The hugely influential conformist Christian Luther described Job as a saint, but also a sinner—thereby demonstrating that Job spans the entire spectrum of human character. (Job himself acknowledges that he has sinned, even while insisting that he is innocent, a contradiction reconciled only by the matter of degree, i.e., he has sinned, but nothing commensurate with what Yahweh has inflicted upon him.)
Is the book of Job a complex mosaic of theological nuance that points deftly and artistically to the inescapability of paradox when attempting to reduce God to a linguistic framework? Or is it a creative clusterfuck of sensibilities that betrays the rank confusion of its author(s) and of subsequent editors, redactors, and translators?
Most likely, it is both.
The bottom line about Job is: does he serve God for nothing, i.e., without thought of worldly reward or status (there was little idea of an afterlife for Job or his friends, so any reward has to be in this life). Or does he only serve God because he gets something for it in return?
Behind or underneath this question—so it seems to me—is a still deeper one: does Job—do we—relate to Reality in its highest, best, and eternal aspects, as something separate from ourselves, or as something that we know we cannot ever be, and do not wish to be, separate from?
“Piety” is when God’s interests become indistinguishable from our own—not conceptually (or moralistically) but experientially, i.e., when we cannot discern the difference because there is none. To be real is to want only Reality and what Reality wants (which of course is what Reality gets).
The alternative is a kind of self-erasure through subjugation to an idea of some external principle (even if infinite and eternal) called “God,” based on a belief (or even acceptance) that it is God, and we are merely men.
This is not to be a servant of God, rather a slave to belief, and presumably a quietly (or unconsciously) resentful one, as all slaves are resentful, since a slave serves only because he has no choice about it (if he doesn’t want to be killed or cast out).

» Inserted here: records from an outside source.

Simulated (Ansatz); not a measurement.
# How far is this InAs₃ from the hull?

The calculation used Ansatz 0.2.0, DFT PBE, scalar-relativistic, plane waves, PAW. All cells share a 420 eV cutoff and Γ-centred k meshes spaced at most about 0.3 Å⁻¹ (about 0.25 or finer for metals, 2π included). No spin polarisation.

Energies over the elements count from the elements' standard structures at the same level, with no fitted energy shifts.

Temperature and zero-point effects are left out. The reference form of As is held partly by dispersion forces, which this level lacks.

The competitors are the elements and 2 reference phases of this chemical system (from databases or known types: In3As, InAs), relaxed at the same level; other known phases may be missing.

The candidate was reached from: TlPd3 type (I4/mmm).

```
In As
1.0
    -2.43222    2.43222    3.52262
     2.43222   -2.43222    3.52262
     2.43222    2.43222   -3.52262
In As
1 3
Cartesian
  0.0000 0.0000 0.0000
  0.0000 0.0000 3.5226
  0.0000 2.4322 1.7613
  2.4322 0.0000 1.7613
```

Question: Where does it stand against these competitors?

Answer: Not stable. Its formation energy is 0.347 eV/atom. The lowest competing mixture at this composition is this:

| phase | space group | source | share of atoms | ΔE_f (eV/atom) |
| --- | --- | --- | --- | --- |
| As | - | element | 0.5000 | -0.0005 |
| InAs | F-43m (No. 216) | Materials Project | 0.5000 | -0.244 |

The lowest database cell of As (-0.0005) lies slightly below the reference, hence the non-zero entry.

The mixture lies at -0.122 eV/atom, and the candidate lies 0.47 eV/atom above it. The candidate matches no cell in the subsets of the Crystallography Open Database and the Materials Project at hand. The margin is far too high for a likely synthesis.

It is tautological to say that wisdom involves facing and accepting Reality. The same goes surely for God.
Said differently, the only reasonable value of a mental construct “God” is as a marker, place-keeper, and measure for our willingness to conform to (face up to and accept) what is Reality.
This may begin with what is outside of us (that we do not like), but it must quickly end up on the inside, all the way to the very core of us.